Climate predictions of marine fish
Global climate model simulations of marine fish typically project declines in fish community biomass ranging between 5 to 15% depending on the climate scenario (Tittensor et al. 2021). Most of these fish community models have a temperature scaling of metabolic and feeding rates that is approximately doubled each 10°C increase (Q 10 of 2). Since fish community biomass is inversely related to the effect of temperature on individual rates, biomass declines as temperature increases. Both our SEM and trophodynamic model findings support this parametrization.
The above parametrization of metabolic and feeding rates is naturally a simplification of temperature effects on fish physiology. Studies have indicated that the temperature scaling of feeding rates is typically lower than the scaling of metabolic rates (Vucic-Pestic et al.2011; Rall et al. 2012), as implemented in some global fish models (Cheung et al. 2013; Petrik et al. 2019). The lower temperature scaling of feeding rates reduces the fraction of energy that is available for fish growth in warmer waters. As a consequence, average fish growth increases less along a temperature cline than the expected increase in metabolism (van Denderen et al. 2020). So far, it has been difficult to predict how such temperature scaling at the individual level translate to the overall community. Our empirical results provide evidence indicating that demersal community biomass is equally constrained by temperature.
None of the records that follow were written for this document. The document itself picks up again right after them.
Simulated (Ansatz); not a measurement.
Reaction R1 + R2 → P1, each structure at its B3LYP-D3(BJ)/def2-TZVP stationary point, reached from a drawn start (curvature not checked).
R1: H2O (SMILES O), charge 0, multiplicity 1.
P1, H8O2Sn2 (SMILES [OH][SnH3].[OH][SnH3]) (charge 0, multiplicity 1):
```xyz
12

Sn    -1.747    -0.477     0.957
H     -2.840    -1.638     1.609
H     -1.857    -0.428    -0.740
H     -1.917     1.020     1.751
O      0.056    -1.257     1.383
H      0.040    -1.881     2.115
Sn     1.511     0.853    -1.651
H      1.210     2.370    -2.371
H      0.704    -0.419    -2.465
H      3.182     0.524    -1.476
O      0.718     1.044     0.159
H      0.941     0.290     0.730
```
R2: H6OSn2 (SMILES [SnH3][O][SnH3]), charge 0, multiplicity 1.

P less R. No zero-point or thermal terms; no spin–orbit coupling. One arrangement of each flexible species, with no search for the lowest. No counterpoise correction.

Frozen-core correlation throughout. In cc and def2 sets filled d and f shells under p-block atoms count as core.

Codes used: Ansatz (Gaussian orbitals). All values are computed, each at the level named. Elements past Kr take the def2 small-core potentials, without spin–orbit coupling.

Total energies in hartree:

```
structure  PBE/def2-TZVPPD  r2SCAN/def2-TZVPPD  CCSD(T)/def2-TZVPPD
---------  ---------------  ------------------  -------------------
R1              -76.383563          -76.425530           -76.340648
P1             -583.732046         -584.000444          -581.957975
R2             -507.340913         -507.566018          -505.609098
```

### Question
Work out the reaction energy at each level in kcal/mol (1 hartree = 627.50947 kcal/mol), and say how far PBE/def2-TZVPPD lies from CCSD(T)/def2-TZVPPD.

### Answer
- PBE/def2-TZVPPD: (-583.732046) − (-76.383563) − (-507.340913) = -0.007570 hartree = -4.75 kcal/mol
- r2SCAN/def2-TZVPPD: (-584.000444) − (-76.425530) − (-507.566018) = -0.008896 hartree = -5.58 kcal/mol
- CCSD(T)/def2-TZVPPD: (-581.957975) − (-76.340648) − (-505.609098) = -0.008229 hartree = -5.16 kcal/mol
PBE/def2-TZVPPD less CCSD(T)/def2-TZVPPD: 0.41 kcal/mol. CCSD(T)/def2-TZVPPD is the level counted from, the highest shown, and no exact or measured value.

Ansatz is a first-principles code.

We observed no changes in demersal fish biomass that were correlated with temperature over the time period of the survey data. Temperature and fisheries catch fluctuate in time and fish populations may have lagged responses to both. We therefore expect that the observed variations in temperature were too small to reveal a signal, at least during the study period. Other studies reporting changes in fish populations and communities under recent warming investigated species-specific responses in recruitment, productivity and/or distributional changes, as well as shifts in the trait-composition of the fish community (Pinsky et al. 2013; Frainer et al.2017; Free et al. 2019; Friedland et al. 2020). The latter are likely more sensitive to environmental changes than demersal community biomass, as these trait-based metrics account for changes in both composition and relative abundances of individual species.